Wednesday, February 6, 2008

Marine climate change on the increase

In England, the Marine Climate Change Impacts Partnership (MCCIP) was launched in March 2005 and is a partnership between scientists, the government, its agencies, and NGOs. The principal aim is to develop a long-term approach to understanding and communicating the implications of climate change for oceans. Via, they've issued a report: ... The Marine Climate Change Impacts Partnership (MCCIP) report card 2007-08 highlights just how much climate change has affected the United Kingdom's marine environment and what the future impacts may be. Key findings from the report published today include:

* 2006 was the second warmest year for UK coastal waters since records began in 1870; seven of the 10 warmest years have been in the last decade.

* Warmer winters have been strongly linked to reduced breeding success and survival in some seabird populations.

* Models predict fewer storms in future but there will be increased numbers of severe storms

* Coastal erosion and flooding is expected to increase.

Cabinet Secretary for Rural Affairs and the Environment Richard Lochhead said:

"Climate change, including marine climate change, is one of the most serious threats facing us today. It is a truly global issue and can only be tackled if we work together. Our seas play a vital role in regulating our climate and are a lifeline for the communities that live around them.

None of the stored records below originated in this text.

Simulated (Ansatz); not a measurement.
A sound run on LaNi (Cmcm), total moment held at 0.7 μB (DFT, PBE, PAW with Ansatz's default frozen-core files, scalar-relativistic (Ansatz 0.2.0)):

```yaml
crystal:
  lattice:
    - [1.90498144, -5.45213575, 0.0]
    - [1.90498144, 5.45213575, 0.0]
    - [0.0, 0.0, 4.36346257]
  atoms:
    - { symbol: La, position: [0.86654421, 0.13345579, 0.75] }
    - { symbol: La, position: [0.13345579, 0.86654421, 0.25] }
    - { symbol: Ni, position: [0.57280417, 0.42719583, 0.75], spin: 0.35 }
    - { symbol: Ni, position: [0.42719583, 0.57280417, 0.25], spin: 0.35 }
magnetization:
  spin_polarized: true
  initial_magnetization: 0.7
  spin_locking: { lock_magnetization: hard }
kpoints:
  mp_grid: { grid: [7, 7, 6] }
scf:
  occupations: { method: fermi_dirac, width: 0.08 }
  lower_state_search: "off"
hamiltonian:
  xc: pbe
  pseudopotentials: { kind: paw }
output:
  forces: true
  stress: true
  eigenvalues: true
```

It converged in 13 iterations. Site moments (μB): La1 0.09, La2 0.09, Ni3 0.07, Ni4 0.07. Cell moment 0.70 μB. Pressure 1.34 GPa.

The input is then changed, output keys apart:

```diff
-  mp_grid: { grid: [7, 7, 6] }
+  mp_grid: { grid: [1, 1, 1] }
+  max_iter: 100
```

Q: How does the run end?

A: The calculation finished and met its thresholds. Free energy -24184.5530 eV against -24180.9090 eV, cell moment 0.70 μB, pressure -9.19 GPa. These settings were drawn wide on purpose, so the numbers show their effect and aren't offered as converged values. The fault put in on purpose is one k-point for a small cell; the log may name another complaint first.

"Our winters are getting wetter and warmer, sea levels are rising and coastal erosion is increasing. Our marine wildlife is now having to cope with these as well as other pressures, and is beginning to suffer as a result. Our marine industries also have to cope with changes. These are happening now and we must take action. We will shortly be publishing our consultation on proposals for a Scottish Climate Change Bill, including a mandatory target to achieve an 80 per cent reduction in Scottish emissions by 2050.

"The Marine Climate Change Impacts Partnershop (MCCIP) annual report card paints a disturbing picture. But MCCIP are playing a vital role in helping us understand what we need to do to tackle the problem of climate change."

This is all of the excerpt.